Second is the lively urban vernacular of the Central district’s 170 year-old Graham Street wet market precinct, whose low-rise fabric embody the city’s fine-grain metamorphosis. The precinct is currently facing wholesale redevelopment and with it the potential eradication of the city’s self-evolving meshwork of spatio-cultural practices. Value Farm speculates retroactively turning rooftops of an entire demolished wet market block into farming terrain. Nature is excavated anew from Hong Kong’s urban past; rooftop configurations are taken as “new ground” to cultivate a viable post-urban future.

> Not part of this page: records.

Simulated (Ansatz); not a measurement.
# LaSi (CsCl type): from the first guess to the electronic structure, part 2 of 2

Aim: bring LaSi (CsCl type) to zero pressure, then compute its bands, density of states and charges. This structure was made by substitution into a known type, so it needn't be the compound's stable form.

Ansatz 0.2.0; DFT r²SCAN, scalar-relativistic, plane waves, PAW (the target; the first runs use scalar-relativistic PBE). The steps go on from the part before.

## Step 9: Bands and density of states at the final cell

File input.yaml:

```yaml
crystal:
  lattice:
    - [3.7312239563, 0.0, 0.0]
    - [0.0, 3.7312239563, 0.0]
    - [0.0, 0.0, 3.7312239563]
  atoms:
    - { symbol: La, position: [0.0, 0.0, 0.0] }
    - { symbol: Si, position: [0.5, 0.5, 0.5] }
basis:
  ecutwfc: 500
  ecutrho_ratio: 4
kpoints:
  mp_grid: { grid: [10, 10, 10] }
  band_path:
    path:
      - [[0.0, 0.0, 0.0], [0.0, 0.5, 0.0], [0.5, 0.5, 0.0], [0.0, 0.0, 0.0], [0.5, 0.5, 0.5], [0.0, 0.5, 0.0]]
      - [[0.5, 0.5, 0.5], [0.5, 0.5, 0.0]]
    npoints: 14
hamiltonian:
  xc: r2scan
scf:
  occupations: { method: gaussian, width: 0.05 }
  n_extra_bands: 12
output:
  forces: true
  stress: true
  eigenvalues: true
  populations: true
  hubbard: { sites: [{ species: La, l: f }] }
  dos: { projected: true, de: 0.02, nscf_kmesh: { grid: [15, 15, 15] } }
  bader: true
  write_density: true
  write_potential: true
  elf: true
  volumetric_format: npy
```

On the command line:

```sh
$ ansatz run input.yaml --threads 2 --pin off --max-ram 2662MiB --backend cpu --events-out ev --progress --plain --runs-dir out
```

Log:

The concept is transplanted onto a full-scale 2,100m2 open site within the factory premises as “test ground”. Brick enclosures are abstracted and compressed “rooftop farming plots” whose different heights allow varying soil depths for different crops. Original stair cores are converted into brick platforms and open pavilions to accommodate future activities. An irrigation pond collecting the site’s natural underground water source, an integrated sprinkler system, nursery as well as projection room and exhibition facilities are added.
Re-valuing the Site
Instead of treating “landscape” as a passive, detached ‘view of the land’, Value Farm emphasizes curative transformation. The site’s existing qualities are revealed, features such as old walls and large trees redeemed and given new life, resources such as the natural underground water are gathered by digging a new irrigation pond, and simply decorating it with the large rocks uncovered by the excavation. Resonating with the Value Factory’s new production of ‘culture’ within the factory buildings for the Biennale, Value Farm reworks the site to produce “nature”, reviving the land’s fecundity. Invoking the analogy of the self-reliant convent lifestyle, the site is also conceptualized as an enclosed garden configured for farming and physical cultivation.
Transplanting post-urban values
Besides conceptual inspiration for Value Farm’s design, Hong Kong character, seeds and workforce are injected to realize a productive performance. Hybrid crops reflect Hong Kongers’ alternative and healthy taste, while addressing food safety and accessibility, urban sustainability and self-sufficiency. Apart from creating and maintaining the farm, major events such as Sowing, Tasting and Market Festivals are organised to nurture cross-border exchange engaging local citizens, community groups, professionals and visitors. Hong Kong’s post-urban value is demonstrated via producing green, food, smell and taste in an engaging and most unexpected way.
While revalorizing disused industrial land in Shenzhen, Value Farm cultivates refreshing nourishment for all. With abundant local enthusiasm, well-supported by community groups and well-received by the media, there is every chance Value Farm can endure and convert the site permanently to continue producing new value for all. More importantly, it can serve as a test-bed for further propagations of such a performative ensemble of living, participatory, urban farming-event-architecture.